I want to tell you in advance that I am at this point in my life pained whenever I spend money on frivolous things, like pedicures, or on things that are more expensive than they ought to be, like women’s clothes sold at blimped-out prices. I have witnessed so much poverty and suffering in the world and have myself lived so often on the very edge of life that indulgences like these make me feel ashamed. That said, I had a pedicure today and, after, bought overpriced ladies’ garments.

The pedicure I can explain: I no longer see well enough to clip, much less polish, my own toenails, and painting your toenails in summer is de rigueur if you wear open shoes at work. The clothes I can’t really explain, but, in my defense, it’s rare for me to run into deeply discounted fashions that fit me well. I have found that one needs to be a size 0 and below or a size 16 and above to have really good luck at sales. And, my mother drilled into me, and sadly to the core, the idea that only the poor and the uneducated buy things on sale, even though she had only a high school education and, while growing up, was herself poor.

It should come as no surprise, then, that I reek of guilt whenever I walk into a nail salon, and to compensate I become meek. Today, however, I gave up that silly show when a pimply young girl in a stained pink dress bent my toe so hard that I howled and then dug into the cuticle so deeply that I bled. She giggled, gossiped with the  toiling pedicurists to her left and right, and looked everywhere else but down. At one point, her cell, which was across the room, rang, and she ran off to answer it. “Really?” I asked no one in particular.

Generally, I am obsequious in any situation where I feel I am exploiting people who are doing dog work. Today, however, I wanted to eviscerate this adolescent, who grew tired of my feet in about ten minutes; instead of disembowelling her, though, I left without giving her a tip. “Bitch,” she probably muttered as I walked on by.

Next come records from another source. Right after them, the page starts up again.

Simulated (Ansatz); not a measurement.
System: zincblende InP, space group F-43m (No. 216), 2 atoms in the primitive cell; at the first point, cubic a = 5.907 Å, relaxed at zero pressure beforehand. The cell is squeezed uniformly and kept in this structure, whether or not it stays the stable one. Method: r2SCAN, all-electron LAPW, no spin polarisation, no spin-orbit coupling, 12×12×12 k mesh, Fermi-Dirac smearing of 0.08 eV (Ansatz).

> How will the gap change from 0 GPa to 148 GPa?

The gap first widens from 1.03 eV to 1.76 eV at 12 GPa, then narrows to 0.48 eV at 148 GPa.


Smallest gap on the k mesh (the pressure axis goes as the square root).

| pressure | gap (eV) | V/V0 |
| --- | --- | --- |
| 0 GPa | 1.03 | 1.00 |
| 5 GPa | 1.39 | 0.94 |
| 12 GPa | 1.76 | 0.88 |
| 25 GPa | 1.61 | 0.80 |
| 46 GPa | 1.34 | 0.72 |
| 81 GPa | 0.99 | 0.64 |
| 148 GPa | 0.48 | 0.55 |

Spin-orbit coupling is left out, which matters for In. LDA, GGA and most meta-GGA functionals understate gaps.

Later, while trawling a nearby Chico’s, I wanted to throttle the fawning saleswomen who refused to leave me alone. Could they help me, no thank you, was I sure they couldn’t help me, no thank you, could they hang up my clothes in a dressing room, no thank you, could they bring me something in a larger size, no thank you, could they bring me something in a smaller size, no thank you, could they see how I looked in the blue one, no thank you. Let me just say that I didn’t behave well.

I think it is this that got me upset and made me behave badly: I can no longer endure the insensitivities and cruelties of others, and I suppose this is partly so because of the long line of ragtag scoundrels who have traipsed heavyfooted through my life. More true now, though, is the pain I feel when I see us become the machines nature intended.